There are many more kinds of information which departments could seek from a peer review of teaching program. As a later questions suggests, there may be other better ways of finding some of the information in this list. This issue, of what kind of information does a department want is critical in designing a peer review of teaching program which will actually provide reliable information of the kind the department is seeking.

2. Who should get this information?

Common responses:

  • only the person being reviewed (may be appropriate when "How good is my teaching, and how could I make it better?" is the major departmental objective)
  • colleagues
  • department chair/administrators
  • divisional committee

This issue, who sees the results of a peer review, is often one of the most difficult in developing a peer review of teaching program. If a clear set of objectives for peer review has been established from question #1, there may be less contention on the issue of who sees the results. For personal review and feedback, for example, it may be quite appropriate that only the reviewer and reviewee see the results. For tenure promotion cases, evidence of peer review of teaching is now required by all UW-Madison divisional committees, so some documentation of the review will need to be presented to the department chair and the divisional committee. For other objectives developed by the department, discussion of who will see the results before any peer review has occurred is essential.

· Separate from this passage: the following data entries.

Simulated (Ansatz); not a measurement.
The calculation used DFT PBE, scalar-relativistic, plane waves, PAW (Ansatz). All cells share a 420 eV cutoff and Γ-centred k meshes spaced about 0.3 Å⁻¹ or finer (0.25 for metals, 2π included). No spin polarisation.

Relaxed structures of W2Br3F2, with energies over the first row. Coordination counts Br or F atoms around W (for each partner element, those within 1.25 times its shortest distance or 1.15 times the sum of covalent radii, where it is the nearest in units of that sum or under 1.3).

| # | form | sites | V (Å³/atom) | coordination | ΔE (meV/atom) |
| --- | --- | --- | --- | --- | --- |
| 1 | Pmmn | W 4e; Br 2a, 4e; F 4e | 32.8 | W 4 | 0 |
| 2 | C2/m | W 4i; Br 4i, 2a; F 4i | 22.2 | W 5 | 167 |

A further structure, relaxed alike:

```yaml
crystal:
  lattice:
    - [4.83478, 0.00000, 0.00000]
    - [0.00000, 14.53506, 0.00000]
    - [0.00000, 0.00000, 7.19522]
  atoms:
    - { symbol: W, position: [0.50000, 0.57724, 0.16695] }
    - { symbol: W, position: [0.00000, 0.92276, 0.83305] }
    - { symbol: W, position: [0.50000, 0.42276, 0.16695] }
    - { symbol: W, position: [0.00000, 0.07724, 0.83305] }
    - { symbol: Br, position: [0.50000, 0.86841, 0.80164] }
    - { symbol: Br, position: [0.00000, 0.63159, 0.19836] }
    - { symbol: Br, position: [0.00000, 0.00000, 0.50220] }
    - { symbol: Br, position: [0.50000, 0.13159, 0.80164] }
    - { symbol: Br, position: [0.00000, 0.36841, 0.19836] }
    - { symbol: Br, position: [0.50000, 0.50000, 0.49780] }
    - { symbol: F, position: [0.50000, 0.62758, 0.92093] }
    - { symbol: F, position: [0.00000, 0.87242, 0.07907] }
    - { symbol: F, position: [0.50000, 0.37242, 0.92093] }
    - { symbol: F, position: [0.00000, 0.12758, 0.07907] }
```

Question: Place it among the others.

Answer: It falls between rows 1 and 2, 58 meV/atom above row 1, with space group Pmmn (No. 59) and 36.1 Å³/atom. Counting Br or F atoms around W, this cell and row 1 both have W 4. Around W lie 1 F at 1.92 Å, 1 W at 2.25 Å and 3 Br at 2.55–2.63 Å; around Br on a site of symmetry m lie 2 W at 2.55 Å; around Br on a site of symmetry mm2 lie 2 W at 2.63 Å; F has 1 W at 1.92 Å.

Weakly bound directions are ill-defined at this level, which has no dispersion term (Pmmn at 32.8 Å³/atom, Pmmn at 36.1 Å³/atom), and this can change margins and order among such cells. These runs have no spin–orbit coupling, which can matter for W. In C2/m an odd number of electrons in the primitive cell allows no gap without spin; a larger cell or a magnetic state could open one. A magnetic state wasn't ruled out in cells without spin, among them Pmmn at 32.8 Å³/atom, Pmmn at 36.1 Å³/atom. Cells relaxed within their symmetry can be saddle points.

This issue gets at the nub of what will the results be used for. Will they be for promotion? Merit raises? Firing "lousy" teachers? Helping all faculty improve their teaching? As noted above, these issues should be settled before the program is initiated, and the decisions made need to be adhered to.

3. Is peer review, as the group understands it, the best way to get this information?

Common responses:

  • yes (reviewing peers is the best or only way to find out what we'd like to know)
  • no (reviewing peers really won't provide useful information on a topic)

While peer review can provide useful information on many teaching and learning issues, it does not provide information on all issues. In some cases, it may not be the best way to find out what a department wants to know. For example, peer review is a great way for a good teacher to find out how she/he could be better. It is probably not a great way to find out what students like best and least about a course or curriculum unless student interviews are included as part of the peer review. Peer review can help obtain information about teaching and learning which is not available by other means, but it should not be the only way in which information about teaching and learning is obtained. Different methods (student questionnaires, focus groups, other "tests") should be employed to obtain as complete a picture of the teaching and learning experience as possible.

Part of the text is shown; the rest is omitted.